Former Meta security expert Arturo Béjar, who was allegedly hired specifically to help prevent harms against children, is speaking out about Instagram’s moderation failures — including the personal impacts it has had on his daughter, who has been repeatedly harassed on the platform. Béjar’s claims that Meta “chose not to” address the known harms that teenagers were experiencing from its platforms is part of the company’s long history of failing to adequately moderate harmful content for children and teens.
In a November 2 report by The Wall Street Journal, Béjar detailed his experience trying to raise his concerns internally at Meta. In 2021, Béjar wrote to Meta CEO Mark Zuckerberg and other company officials, describing “a critical gap in how we as a company approach harm” and laying out ideas for how the platform could better address the problem. “Two years later, the problems Bejar identified remain unresolved, and new blind spots have emerged,” the Journal wrote, despite the company’s own metrics showing that “the approach was tremendously effective.”

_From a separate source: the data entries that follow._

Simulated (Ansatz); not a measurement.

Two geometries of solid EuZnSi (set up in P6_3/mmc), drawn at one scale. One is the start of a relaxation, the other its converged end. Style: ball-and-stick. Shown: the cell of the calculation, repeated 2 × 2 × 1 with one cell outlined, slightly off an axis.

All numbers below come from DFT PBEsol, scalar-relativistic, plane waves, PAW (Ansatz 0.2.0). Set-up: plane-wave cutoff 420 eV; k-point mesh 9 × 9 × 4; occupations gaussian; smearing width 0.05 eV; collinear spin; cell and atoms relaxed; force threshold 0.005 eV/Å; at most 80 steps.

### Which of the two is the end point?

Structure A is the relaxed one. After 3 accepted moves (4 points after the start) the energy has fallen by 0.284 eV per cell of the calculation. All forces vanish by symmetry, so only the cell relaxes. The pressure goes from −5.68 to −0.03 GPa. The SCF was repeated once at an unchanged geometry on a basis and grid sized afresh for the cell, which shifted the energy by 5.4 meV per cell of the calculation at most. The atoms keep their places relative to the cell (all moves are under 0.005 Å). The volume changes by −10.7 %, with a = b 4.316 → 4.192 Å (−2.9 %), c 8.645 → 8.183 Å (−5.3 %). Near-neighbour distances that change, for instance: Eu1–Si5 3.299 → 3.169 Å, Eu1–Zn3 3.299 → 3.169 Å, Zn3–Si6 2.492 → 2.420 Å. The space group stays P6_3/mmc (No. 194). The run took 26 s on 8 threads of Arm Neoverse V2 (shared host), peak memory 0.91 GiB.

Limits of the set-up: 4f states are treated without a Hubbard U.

The outperformance of Meta’s automated enforcement relied on what Bejar considered two sleights of hand. The systems didn’t catch anywhere near the majority of banned content—only the majority of what the company ultimately removed. As a data scientist warned Guy Rosen, Facebook’s head of integrity at the time, Meta’s classifiers were reliable enough to remove only a low single-digit percentage of hate speech with any degree of precision.
...
Also buttressing Meta’s statistics were rules written narrowly enough to ban only unambiguously vile material. Meta’s rules didn’t clearly prohibit adults from flooding the comments section on a teenager’s posts with kiss emojis or posting pictures of kids in their underwear, inviting their followers to “see more” in a private Facebook Messenger group.
Narrow rules and unreliable automated enforcement systems left a lot of room for bad behavior—but they made the company’s child-safety statistics look pretty good according to Meta’s metric of choice: prevalence.
Béjar spoke before Congress last week, where he was introduced as an engineer “who was hired specifically to help prevent harms against children,” and he detailed his firsthand experience with how the company “executives, including Zuckerberg, knew about the harms Instagram was causing but chose not to make meaningful changes to address them.”
In an interview with The Associated Press, Béjar said, “I can safely say that Meta’s executives knew the harm that teenagers were experiencing, that there were things that they could do that are very doable and that they chose not to do them.”
Béjar’s ignored warnings are part of a larger trend of Meta failing to address harmful content on its platforms, specifically with respect to children and teens. The company currently faces a lawsuit from multiple states for allegedly “knowingly using features on Instagram and Facebook to hook children to its platforms.” The state of Massachusetts also filed another lawsuit against Meta for Zuckerberg’s alleged dismissal of concerns around Instagram’s impact on the mental health of users.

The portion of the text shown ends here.